PDA

View Full Version : Explain to me why websites crash



ExtraSlow
09-19-2016, 10:45 AM
OK, I'm sure this isn't rocket science, but it's been bugging me.

I've heard a lot of stories of website which get short-term surges in traffic, and that causes them to be down for a while.

I get that bandwidth, or server capacity, could be a limiting factor, but what ACTUALLY happens? Does it mean only a percentage of the people trying to visit the page get through, or is everyone just really slow, or is the whole thing down for a period?

Recently experienced this while trying to sign up for parent-teacher interviews though the CBE website. Surely they have a pretty good idea off how much traffic they can expect? After all, they know how many kids they teach, and how many teachers they employ.

No idea if they staggered the log-inn times for different schools. Seems like they probably should.

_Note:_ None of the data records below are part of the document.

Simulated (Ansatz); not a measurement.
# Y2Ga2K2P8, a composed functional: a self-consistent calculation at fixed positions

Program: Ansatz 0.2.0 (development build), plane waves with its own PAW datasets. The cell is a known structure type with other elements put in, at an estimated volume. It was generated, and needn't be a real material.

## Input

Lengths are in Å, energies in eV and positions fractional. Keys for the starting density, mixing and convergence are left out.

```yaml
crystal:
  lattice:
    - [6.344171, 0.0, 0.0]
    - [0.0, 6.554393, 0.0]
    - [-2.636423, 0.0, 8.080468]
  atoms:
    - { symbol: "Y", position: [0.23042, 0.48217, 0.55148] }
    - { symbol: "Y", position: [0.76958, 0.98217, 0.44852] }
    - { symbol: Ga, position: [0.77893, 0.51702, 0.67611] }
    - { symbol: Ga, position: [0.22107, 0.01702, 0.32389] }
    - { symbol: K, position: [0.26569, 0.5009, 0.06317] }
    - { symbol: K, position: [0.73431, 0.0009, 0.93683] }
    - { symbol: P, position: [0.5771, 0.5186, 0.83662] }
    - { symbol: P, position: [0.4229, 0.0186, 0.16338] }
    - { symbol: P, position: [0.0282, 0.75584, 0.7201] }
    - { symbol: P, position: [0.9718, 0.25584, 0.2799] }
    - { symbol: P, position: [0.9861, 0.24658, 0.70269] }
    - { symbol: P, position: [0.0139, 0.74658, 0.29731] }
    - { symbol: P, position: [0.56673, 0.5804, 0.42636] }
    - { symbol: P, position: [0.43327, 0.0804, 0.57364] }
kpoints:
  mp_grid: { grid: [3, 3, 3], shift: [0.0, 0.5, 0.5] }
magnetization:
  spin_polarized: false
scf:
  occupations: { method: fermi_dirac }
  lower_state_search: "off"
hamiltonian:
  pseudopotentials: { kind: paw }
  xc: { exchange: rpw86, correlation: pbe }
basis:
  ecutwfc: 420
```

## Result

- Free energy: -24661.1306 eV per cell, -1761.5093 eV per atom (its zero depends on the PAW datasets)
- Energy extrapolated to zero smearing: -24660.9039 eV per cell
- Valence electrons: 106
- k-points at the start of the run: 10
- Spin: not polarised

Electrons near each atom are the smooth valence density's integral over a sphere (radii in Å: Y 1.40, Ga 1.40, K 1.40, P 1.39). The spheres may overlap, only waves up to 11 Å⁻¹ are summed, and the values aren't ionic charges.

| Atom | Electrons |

Since I now run two websites, I'd like to know if this is something I should be worrying about for the future. I'm hoping at some point I'll surpass my current average of about 100 visits a month . . . :whipped:

Anywhoooooo . . . .
talk to me like an idiot, how does this happen?

taemo
09-19-2016, 11:11 AM
eithere suddenly there's too many users trying to access your webserver or your server or network is not able to handle the amount of traffic
bL_YPUejMdw

codetrap
09-19-2016, 11:36 AM
.

-relk-
09-19-2016, 11:36 AM
The above video explains it well.

An easy analogy that works for me is to think of it like a 2 lane tunnel. It can easily handle 100 cars/hour, but throw 10000 cars from 10 lanes in a minute through, and traffic will climb to a standstill. Stop the influx of cars and reset everything, and traffic is running smoothly again.

revelations
09-19-2016, 11:41 AM
Im sure website dev guys could list a dozen reasons why a website crashes (refuses to load).

DDOS is just one.

rage2
09-19-2016, 11:49 AM
Originally posted by codetrap
Incompetent admins.
It's not that simple. You can throw as much hardware at it and it could still fail due to limitations in what's delivering the web pages. It's an easy solution for a static website, but when you start getting into dynamically generated content where there's components involved for session data management, or database backends for generating said dynamic content, it gets much more complicated. Every single component needs to be able to scale up quickly to not become a bottleneck, and the code + services needs to be able to work in that model efficiently.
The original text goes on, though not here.